A typical computer forensics case deals with a tremendous amount of data and whether we analyze it in an automated fashion or walk our way through evidence manually we are pretty much wasting our time until we finally find the first clue. Purists could say here that we are not really wasting our time as we are slowly ruling out the possibilities and they are right, but I hope they will agree that such analysis are not fun. It can be quite frustrating, and more so as we know that finding that first trace of suspicious activity is what will shape further analysis – in fact it is what really kicks off the proper investigation (and this is also where the fun begins ).

But finding that first piece of puzzle is not a trivial task. For many reasons. If you are lucky you may find malware still running in memory, the evidence has not been contaminated, or the clues are all over the place. In many cases though, the evidence may have been already contaminated by the attackers or ‘helpful’ IT staff that cleaned up the system before the data acquisition. There may be no malware involved at all as the case is dealing with a contraband, fraud, plagiarism or other issues. Also, in many production environment there is a lot changes introduced to the system on regular basis (e.g. via system updates, transaction records, logs, etc.), often saved into separate files generating large amount of small files. Analyzing such systems can be a real nightmare (e.g. a hundreds of thousands files on a single file systems).

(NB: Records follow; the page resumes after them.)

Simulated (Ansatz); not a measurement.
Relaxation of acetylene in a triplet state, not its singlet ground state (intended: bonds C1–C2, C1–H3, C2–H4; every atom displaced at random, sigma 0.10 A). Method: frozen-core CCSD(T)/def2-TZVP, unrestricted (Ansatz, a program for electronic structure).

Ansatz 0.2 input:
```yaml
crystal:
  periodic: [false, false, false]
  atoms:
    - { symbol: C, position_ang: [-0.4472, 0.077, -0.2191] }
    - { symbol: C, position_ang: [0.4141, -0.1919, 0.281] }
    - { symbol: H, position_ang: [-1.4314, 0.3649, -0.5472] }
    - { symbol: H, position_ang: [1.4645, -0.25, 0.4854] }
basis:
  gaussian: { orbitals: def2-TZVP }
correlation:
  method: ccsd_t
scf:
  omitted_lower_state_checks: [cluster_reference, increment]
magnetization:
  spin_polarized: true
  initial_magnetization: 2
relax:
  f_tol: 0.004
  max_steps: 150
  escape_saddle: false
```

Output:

Over the years  investigators designed many techniques to sift through the data and adapted them into many useful tools and methodologies. We have got Timelines, Filetyping, various filtering, Least Frequency of Occurrence, and many other system- or artifact-specific analysis e.g. these of processes, registry, prefetch files etc.

A typical Windows system is a mess. Operating system files, applications, user profiles, data copied all over the place by users (often many of them), followed by the content of temp folders, cache directories, recycled folders, admin scripts, registry clutter, and production data (if it applies). And lots more.

How to reduce this data into something useful?

One easy way to make some sense of it is by using filtering e.g. by file typing. Files with specific extensions can be grouped together and such groups assessed one by one. This may work, but is also very inefficient. There could be literally hundreds of thousands files of the same file extension. There are also hundreds, often thousands of different file extensions on the system. On top of that, file extension is not necessary indicative of a file content (.exe file doesn’t need to be an executable, and pictures or executable can be stored in files with misleading extensions).

Another way to look at the file system is to realize that file system changes are logically grouped and often happen in an atomic or almost-atomic way i.e. all at once within a short period of time – forming pretty much a sequence of ‘file system updates’. These are clusters we will try to focus on here. These updates often happen on regular intervals and affect only specific paths. Knowing that one can try to build an improved timeline, based not on all timestamps, but on ranges of timestamps.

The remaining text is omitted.